So, here’s what I understand (and correct me if I'm off base) miners currently earn a block reward, which includes both a subsidy from inflation and the total of all transaction fees for that block when they successfully mine a new block and add it to the blockchain. Since the total bitcoin supply is capped at 21 million coins, once we hit that limit, miners won’t get the inflationary subsidy anymore. They'll only get the transaction fees.
So my question is, will bitcoin mining still be worth it at that point?
By the way, I looked around a bit but couldn't find any info on how much miners actually pull in from transaction fees. If anyone has a way to figure it out, I'd love to hear it.

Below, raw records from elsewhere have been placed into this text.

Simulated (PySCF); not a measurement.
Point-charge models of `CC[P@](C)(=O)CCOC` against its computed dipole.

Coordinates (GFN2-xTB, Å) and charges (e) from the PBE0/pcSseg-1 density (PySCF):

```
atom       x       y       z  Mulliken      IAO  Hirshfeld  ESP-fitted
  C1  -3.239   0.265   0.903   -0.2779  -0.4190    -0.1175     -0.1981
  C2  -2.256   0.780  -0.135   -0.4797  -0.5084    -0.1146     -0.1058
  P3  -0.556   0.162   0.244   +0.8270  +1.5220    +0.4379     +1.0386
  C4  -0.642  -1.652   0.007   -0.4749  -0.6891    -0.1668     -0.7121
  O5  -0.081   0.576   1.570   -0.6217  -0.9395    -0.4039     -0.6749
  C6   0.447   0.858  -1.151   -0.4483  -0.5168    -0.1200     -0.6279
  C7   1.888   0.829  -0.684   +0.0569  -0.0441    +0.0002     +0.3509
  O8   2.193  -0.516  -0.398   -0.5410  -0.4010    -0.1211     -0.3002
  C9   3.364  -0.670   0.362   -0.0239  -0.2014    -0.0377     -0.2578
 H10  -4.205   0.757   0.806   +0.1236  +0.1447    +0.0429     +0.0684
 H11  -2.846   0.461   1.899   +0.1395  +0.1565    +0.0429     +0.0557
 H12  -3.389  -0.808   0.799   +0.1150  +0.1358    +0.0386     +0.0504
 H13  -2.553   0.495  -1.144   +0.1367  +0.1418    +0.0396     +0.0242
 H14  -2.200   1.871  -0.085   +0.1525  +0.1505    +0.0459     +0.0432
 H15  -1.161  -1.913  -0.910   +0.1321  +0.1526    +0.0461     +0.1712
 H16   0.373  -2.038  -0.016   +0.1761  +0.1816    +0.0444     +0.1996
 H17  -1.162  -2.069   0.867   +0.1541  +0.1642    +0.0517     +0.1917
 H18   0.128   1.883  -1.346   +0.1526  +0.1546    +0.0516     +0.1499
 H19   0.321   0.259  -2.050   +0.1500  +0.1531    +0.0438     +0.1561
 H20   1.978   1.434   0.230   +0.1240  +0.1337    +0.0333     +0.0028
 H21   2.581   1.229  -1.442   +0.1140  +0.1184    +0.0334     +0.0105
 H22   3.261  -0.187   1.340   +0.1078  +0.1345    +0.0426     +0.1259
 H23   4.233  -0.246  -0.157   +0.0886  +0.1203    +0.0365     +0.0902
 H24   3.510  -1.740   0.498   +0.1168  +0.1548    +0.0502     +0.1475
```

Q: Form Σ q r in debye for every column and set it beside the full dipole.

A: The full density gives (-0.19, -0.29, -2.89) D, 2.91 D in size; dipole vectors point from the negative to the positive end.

Wrong area - this belongs in General Discussion. (edit - been moved to correct area)
edit edit: and has been moved back here again....
Plus - there is already the exact same Topic there https://bitcointalk.org/index.php?topic=5363338.0 I suggest you peruse it and lock or delete this one...
As for fees -- there is no calculating involved. Fees only depend on what folks are willing to pay.
Even today, there's no way you can calculate transaction fees for future blocks as there's no exact amount/fee for every transaction, every blocks has different numbers of transactions and different fees so there's no way you can calculate it, what certain is miners will only get fees as their reward once all bitcoin is mined, and for sure bitcoin price is more than what the price now when all bitcoin is mined.
It's a nonsense question. There's no way to know what the value of Bitcoin will be 100 years from now. There's no way to know how high of a fee an average transaction will pay 100 years from now. There's no way to know how much electricity will cost 100 years from now. There's no way to know what the mining difficulty will be 100 years from now. There's no way to know if humans will still exist 100 years from now. There's no way to know if people will still be using Bitcoin 100 years from now.
So, for your nonsense question, I give you a nonsense answer. The answer is yes.
Bitcoin is designed with feedback loops in it. If the value of a block drops, then unprofitable miners stop mining. When unprofitable miners stop mining, the remaining miners become MORE profitable. This continues until ONLY the profitable miners remain. Therefore, it will always be profitable for some people to mine, assuming that Bitcoin still exists. Remember, there were miners back when the mining reward was worth less than $0.01, so humanity has already demonstrated that people will mine bitcoin regardless of its value.
Now that the nonsense question is answered with a nonsense answer, can we lock this thread before it fills up with a few hundred pages of sig ad nonsense?
I thought it belongs to mining because..you know its minning related
I already saw that topic and i didn't come across a reply to my question anywhere thus why i created this topic.
Dunno why are you this mad but great points really..
but when a good chunk of miners (also reffered to as "unprofitable miners") leave the network wouldn't that make it kinda more centralized and vulnerable to 51% attacks ? (in a nonsensical universe of course)
We cannot predict the real effects over bitcoin once the full 21M supply has been mined. The logic behind the ecosystem is that mining cannot stop. As such, once the full supply has been mined, miners will keep receiving fees. As said we cannot predict the effects of this happening; we can probably see a huge increase in fees cost or competition between miner may take them lower... who knows. Even so, Bitcoin is still underdeveloped and many things are still to come.
You can maybe find answers to your questions here
That link has a lot going on about not reaching the cap due to rounding ... and the affect of that ... which is zero.
Clearly someone at that link has very little idea about it and seems to be simply some marketing guy attempting to make sense of what some random person told them.